KEDA is a fantastic fit for this — it’s basically purpose-built for scaling based on external event sources. Here’s a full breakdown.
1. KEDA vs. built-in HPA
The built-in Horizontal Pod Autoscaler only scales based on metrics already inside Kubernetes (CPU, memory, or custom metrics you’ve already piped into the metrics API). KEDA acts as a metrics adapter that connects external systems — Redis, Kafka, RabbitMQ, PostgreSQL, AWS SQS, and dozens more — directly to the HPA machinery. Under the hood, KEDA creates and manages an HPA for you.

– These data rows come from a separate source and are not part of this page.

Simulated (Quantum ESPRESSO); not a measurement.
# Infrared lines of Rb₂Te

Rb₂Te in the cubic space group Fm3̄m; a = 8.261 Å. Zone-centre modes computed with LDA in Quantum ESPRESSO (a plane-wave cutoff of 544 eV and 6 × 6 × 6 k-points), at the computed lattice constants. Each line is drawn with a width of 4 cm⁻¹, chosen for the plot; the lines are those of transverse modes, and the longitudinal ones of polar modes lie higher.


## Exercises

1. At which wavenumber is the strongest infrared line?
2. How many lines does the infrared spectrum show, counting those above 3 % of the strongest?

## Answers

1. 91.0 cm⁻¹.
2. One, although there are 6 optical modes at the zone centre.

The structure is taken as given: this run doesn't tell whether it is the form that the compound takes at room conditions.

The killer feature: KEDA can scale to zero and back. The standard HPA has a minimum of 1 replica.
2. Setup
First, install KEDA on your EKS cluster:
helm repo add kedacore https://kedacore.github.io/charts
helm repo update
helm install keda kedacore/keda --namespace keda --create-namespace
Then create a ScaledObject that targets your Deployment:
apiVersion: keda.sh/v1alpha1
kind: ScaledObject
metadata:
name: job-processor-scaler
namespace: default
spec:
scaleTargetRef:
name: job-processor # your Deployment name
minReplicaCount: 0 # scale to zero when idle
maxReplicaCount: 20 # cap during spikes
pollingInterval: 15 # check Redis every 15s
cooldownPeriod: 120 # wait 2min before scaling down
triggers:
- type: redis-streams
metadata:
address: redis.default.svc.cluster.local:6379
stream: task-queue # your Redis Stream name
consumerGroup: processors # your consumer group
pendingEntriesCount: "5" # scale up when >5 pending entries per replica
The pendingEntriesCount is the target metric — KEDA will try to maintain roughly 5 pending entries per pod. If there are 50 pending entries, KEDA scales to 10 pods.
3. Scale-to-zero behaviour
Yes, KEDA can scale to zero. When minReplicaCount: 0 and the queue is empty for the duration of cooldownPeriod, KEDA removes all pods. When new messages arrive, KEDA detects them during the next pollingInterval and spins up pods.
One thing to know: scale-from-zero latency includes pod scheduling + container startup + your app’s boot time. For jobs where a 15-30 second delay on the first message is acceptable, this is great. If you need sub-second response, keep minReplicaCount: 1.
4. Avoiding thundering herd
A few strategies that work well in production:
- Set
maxReplicaCount conservatively — better to process a bit slower than overwhelm your database or downstream services.
- Use
advanced.horizontalPodAutoscalerConfig to tune HPA behaviour:
spec:
advanced:
horizontalPodAutoscalerConfig:
behavior:
scaleUp:
stabilizationWindowSeconds: 30
policies:
- type: Pods
value: 3
periodSeconds: 60
This limits KEDA to adding at most 3 pods per 60 seconds, with a 30-second stabilisation window. Prevents going from 0 to 20 pods instantly.
- Use pod startup probes so new pods don’t receive work until they’re genuinely ready.
- Add a rate limiter in your consumer code so each pod processes at a controlled rate regardless of how many messages are pending.
We’ve been running this pattern in production for about a year with Redis Streams and it’s been rock solid. Happy to answer follow-up questions about monitoring or alerting around this setup.